Red Setters Return to the River
Growing up as a youngster near a river is spending many magical moments by enjoying times without time. Always at my side was my first red setter Rex who my elder brother and I bought when I was four years old. Even then I would follow my dog with a camera.
After nearly drowning and an illness of Weil following, books on America and its Indian tribes like Apaches filled time. Luckily I survived and was inspired by the world of words.
When Rex died, I needed to pay for my second red setter so I became a newspaper boy. While delivering dailies early in the morning one lucky day and reading them all, I thought why not write in those dailies and breed my own Irish setters?
Journalism was like an adventure book for real in those early days. But it became a big screen near my finish. I seemed jailed by screens as an editor. My last article was about this river, the IJssel in the east of the Netherlands, regenerating after forty years of pollution. Beavers now thrive not far from the statue for the last ones killed mid nineteenth century.
What has this to do with Southerners? Well, Southerners like Irish Setter breeder Pat Carter of Kentucky and hunting guide John White of Tennessee own dogs related to mine, and they like pictures of red setters along this river. So Our Southern Living requested a few photographs.
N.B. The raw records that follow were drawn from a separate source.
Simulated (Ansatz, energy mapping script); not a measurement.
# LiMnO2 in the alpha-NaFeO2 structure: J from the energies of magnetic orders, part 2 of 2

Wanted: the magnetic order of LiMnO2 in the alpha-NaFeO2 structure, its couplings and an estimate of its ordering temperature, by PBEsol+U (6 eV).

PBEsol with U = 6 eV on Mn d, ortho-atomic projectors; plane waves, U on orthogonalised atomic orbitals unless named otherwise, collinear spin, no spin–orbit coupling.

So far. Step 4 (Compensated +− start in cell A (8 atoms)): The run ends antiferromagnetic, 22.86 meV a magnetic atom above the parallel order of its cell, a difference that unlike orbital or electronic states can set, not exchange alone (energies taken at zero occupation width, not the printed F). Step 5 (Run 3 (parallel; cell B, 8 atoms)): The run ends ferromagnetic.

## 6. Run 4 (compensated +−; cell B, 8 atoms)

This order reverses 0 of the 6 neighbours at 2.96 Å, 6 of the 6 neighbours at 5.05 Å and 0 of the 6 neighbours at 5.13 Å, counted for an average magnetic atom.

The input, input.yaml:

The river is where I enjoy my new won freedom so times without time with Giulla, Ceasar, Lady and Apache, related to Pat’s Conor and John’s Hawk. Apache from the USA retrieves half a century of Dutch history.
My return to the river with red setters was aimed as well at making pictures that could not be made in the times of Rex. This works like a time machine since I experience again the essentials generating many better parts of my life. I hope they will contribute to a survival of the original Irish setter.